Slurm version 23.02.07 If I have a QoS defined that has a set number of say GPU devices set in the GrpTRES. Is there an easy way to generate a list of how much of the defined quota is allocated or conversely un-allocated?
e.g.:
Name|Priority|GraceTime|Preempt|PreemptExemptTime|PreemptMode|Flags|UsageThres|UsageFactor|GrpTRES|GrpTRESMins|GrpTRESRunMins|GrpJobs|GrpSubmit|GrpWall|MaxTRES|MaxTRESPerNode|MaxTRESMins|MaxWall|MaxTRESPU|MaxJobsPU|MaxSubmitPU|MaxTRESPA|MaxJobsPA|MaxSubmitPA|MinTRES| normal|0|00:00:00|||cluster|||1.000000|||||||||||cpu=3000,gres/gpu=20||||||| dept1|1|00:00:00|||cluster|||1.000000|cpu=256,gres/gpu:1g.10gb=16,gres/gpu:2g.20gb=8,gres/gpu:3g.40gb=8,gres/gpu:a100.80gb=8||||||||||||||||| dept2|1|00:00:00|||cluster|||1.000000|cpu=256,gres/gpu:1g.10gb=0,gres/gpu:2g.20gb=0,gres/gpu:3g.40gb=0,gres/gpu:a100.80gb=16|||||||||||||||||
So dept1 and dept2 qos are set on the same partition. How can a user with access to one or other see if there are available resources in the partition?
Hi Alistair,
I was holding off replying in the hope someone would have a good answer. In lieu of that, here’s my partial answer:
When I looked at trying to report per-user and per-group qos values a few months I discovered that SLURM reports the information via this command:
scontrol -o show assoc_mgr flags=qos
I haven’t found any documentation explaining the format of that output. It seems to be parsable, but I’m not sure if the format will change in later version of SLURM. I’m using perl regexp’s for the reporting I’m doing, but here’s a grep-based example to extract per-group limits of cpus which works on my setup:
scontrol -o show assoc_mgr flags=qos|grep QOS=dept1|grep -o 'GrpTRES=[^ ]*'|grep -o 'cpu=[0-9]*'
That information is available to all SLURM users. But given the different contexts a qos can be used in, I’m not sure how you might be able to limit reporting only to users who are permitted to use a specific qos.
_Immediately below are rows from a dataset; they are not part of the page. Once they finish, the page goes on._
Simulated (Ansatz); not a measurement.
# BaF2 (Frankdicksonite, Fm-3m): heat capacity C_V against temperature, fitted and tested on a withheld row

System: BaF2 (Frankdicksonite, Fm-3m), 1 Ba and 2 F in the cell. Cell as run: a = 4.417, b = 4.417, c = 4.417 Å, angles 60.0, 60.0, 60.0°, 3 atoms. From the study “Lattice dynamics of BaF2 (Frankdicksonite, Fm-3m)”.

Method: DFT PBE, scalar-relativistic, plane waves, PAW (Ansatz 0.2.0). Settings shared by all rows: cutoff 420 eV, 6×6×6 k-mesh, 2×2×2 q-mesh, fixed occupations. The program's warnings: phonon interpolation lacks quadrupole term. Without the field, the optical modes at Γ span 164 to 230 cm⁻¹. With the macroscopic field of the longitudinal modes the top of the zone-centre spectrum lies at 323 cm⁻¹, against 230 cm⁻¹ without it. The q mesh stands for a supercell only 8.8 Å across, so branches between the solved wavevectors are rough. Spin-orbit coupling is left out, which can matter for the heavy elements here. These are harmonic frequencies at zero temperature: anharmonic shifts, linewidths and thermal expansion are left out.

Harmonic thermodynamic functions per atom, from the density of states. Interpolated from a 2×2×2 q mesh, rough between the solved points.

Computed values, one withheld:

And for completeness, here’s a similar method for extracting per-user gpu limits:
scontrol -o show assoc_mgr flags=qos|grep QOS=myqosname|grep -o 'myusernamel([0-9]*)={[^}]*}'|grep -o 'MaxTRESPU=[^ ]*'|grep -o 'gres/gpu=[0-9]*([0-9]*)'
Regards, Mike
From: Alastair Neil via slurm-users slurm-users@lists.schedmd.com Sent: Tuesday, February 6, 2024 11:30 PM To: slurm-users@schedmd.com Subject: [External] [slurm-users] Is there a way to list allocated/unallocated resources defined in a QoS?
This email originated outside the University. Check before clicking links or attachments. Slurm version 23.02.07 If I have a QoS defined that has a set number of say GPU devices set in the GrpTRES. Is there an easy way to generate a list of how much of the defined quota is allocated or conversely un-allocated?
e.g.:
Name|Priority|GraceTime|Preempt|PreemptExemptTime|PreemptMode|Flags|UsageThres|UsageFactor|GrpTRES|GrpTRESMins|GrpTRESRunMins|GrpJobs|GrpSubmit|GrpWall|MaxTRES|MaxTRESPerNode|MaxTRESMins|MaxWall|MaxTRESPU|MaxJobsPU|MaxSubmitPU|MaxTRESPA|MaxJobsPA|MaxSubmitPA|MinTRES| normal|0|00:00:00|||cluster|||1.000000|||||||||||cpu=3000,gres/gpu=20||||||| dept1|1|00:00:00|||cluster|||1.000000|cpu=256,gres/gpu:1g.10gb=16,gres/gpu:2g.20gb=8,gres/gpu:3g.40gb=8,gres/gpu:a100.80gb=8||||||||||||||||| dept2|1|00:00:00|||cluster|||1.000000|cpu=256,gres/gpu:1g.10gb=0,gres/gpu:2g.20gb=0,gres/gpu:3g.40gb=0,gres/gpu:a100.80gb=16|||||||||||||||||
So dept1 and dept2 qos are set on the same partition. How can a user with access to one or other see if there are available resources in the partition?